One of the critical design constraints of composite plug is the stroke required to set the tool. This length is governed by the stroke provided by the Baker Setting Tool, which is 5.875” for the E4-10 and 8.625” for the E4-20. If the tool requires more stroke than this, the setting tool will likely not shear off of the plug.
The performance of the upper slip, with this configuration, is critical just after setting. The upper slip must bite into the casing to lock the compression into the element and maintain the seal. If the upper slip does not perform as designed, the element will be able to relax and you will lose your seal. What’s interesting is that the element plays a role in maintaining its own compression. If the element didn’t create an opposing force onto the upper cone, it wouldn’t keep support under the slip required to stay engaged with the casing. Without the “back pressure” from the compressed element, the upper slip would not perform its job.
During the Frac
After setting, the wireline BHA will be used to perforate the casing above the plug and then removed from the well. The surface frac equipment will then be rigged up. For a ball drop plug, the majority of what’s run, a ball will be dropped from surface. Once reaching the horizontal part of the well it will be pumped down to land on the plug, isolating the well into two sections. When the ball lands and the frac begins, the pressure will force the mandrel downward until it interacts with the top of the upper slip. The seal must be maintained as it slides through the element.
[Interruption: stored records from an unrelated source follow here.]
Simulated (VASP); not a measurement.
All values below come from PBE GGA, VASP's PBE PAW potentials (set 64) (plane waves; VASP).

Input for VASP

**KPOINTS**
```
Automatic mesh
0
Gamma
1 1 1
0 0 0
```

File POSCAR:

This results in a length of mandrel below the plug equal to the stroke plus the bottom of the plug. This doesn’t really affect the setting or frac components of the plug’s performance but can have an impact on mill up.
During the stimulation there is high pressure exerted on the top side of the plug, with lower pressures on the bottom of the plug. This differential in pressure dictates how the plug must be designed to withstand the forces exerted. As you can see below, the pressure from the frac is exerted on the ball, and the mandrel above the element. Below the ball and the element there is only the pressure from the reservoir. This results in a collapse pressure exerted on the mandrel above the seal. At the seal the mandrel must withstand the collapse pressure and the compression of the element.
The lower slip and cone must withstand the mechanical force generated onto the element and plug from the difference in pressures. The plug provider must use material thicknesses and strengths to achieve a plug that can perform under these conditions. Typically, a failure of a traditional frac plug is caused by the collapse of the lower cone/mandrel causing the lower slips to lose their bite. The performance of the tool is reliant on the strength of the composite.
Another concern for designers is the element’s performance during the high pressure and temperature situations. The rubber element is flexible and will become even more flexible under hot temperatures. When high pressure is added to the mix it can result in the rubber element flowing in the direction of the pressure. Many of the traditional plugs on the market will include an element back up system that is designed to expand with the element as it is set and then provide structure to keep the element in place during the high-pressure phase of the frac.
The final phase of the composite frac plug’s performance is the mill up. I have a couple articles here and here regarding what bit/mill to select for each size plug and why (here and here). Beyond this, traditional plugs mill up in a certain way that drives the recommendations that providers make to their customers.
The plug will be in the same configuration with the mandrel shifted down. Most composite frac plugs have a mandrel that is a tube. The only thing keeping the mandrel from spinning during the milling operation is the friction exerted on the mandrel from the element. The milling operation will have to overcome this spinning to mill effectively.
If you remember earlier, the lower slip’s job is to hold the plug from moving downward during the frac. It also provides this function during the mill up. The forces against a frac plug during the frac is equal to (up to) 10,000 psi times the area of the casing ID. For 5.5” 20# casing this can be up to 200,000 lbs. When milling out the weight on the bit can be up to 10,000 lbs, much less than what the slips are designed to handle. The slips will hold the plug to be milled up until the milling gets down to the lower slips. During the milling of the lower slips the weight of the string will also push the cone downward further holding the slips in place until enough is milled such that the slips can no longer hold the weight and vibration of the milling operation.
When the lower slips give up the remaining slip pieces, lower cone, and mandrel/lower support will become loose in the casing and will generally be washed down to the next plug for full milling. Depending on the design of the slip, these hardened pieces and the large “stump” from the mandrel could cause longer wash times as the pieces move downward. Once these remaining pieces get to the next plug they must become locked in for the mill/bit to establish a cutting pattern. With a traditional plug these pieces must lock onto the top of the next plug and the ball that has landed on the plug as well. If there isn’t enough weight on bit the ball can act as a bearing, keeping the parts spinning and not milling out. My understanding and experience with mill ups has shown that if the mill up times are have greatly increased during an operation, it is probably due to the components spinning and not locking into a cutting pattern.
During the milling operation it is critical that the parts break up into pieces that can be circulated past the milling BHA and make it to surface without impacting the operation or removal of the milling BHA from the well.
The three phases of the composite plug’s life cycle are critical to deliver the value they promise. All composite plug designs have their individual technical differentiators that allow them to provide features and benefits to improve upon the general concepts discussed above. Understanding the general function and performance of these features can help you to make the best decision for your well completion.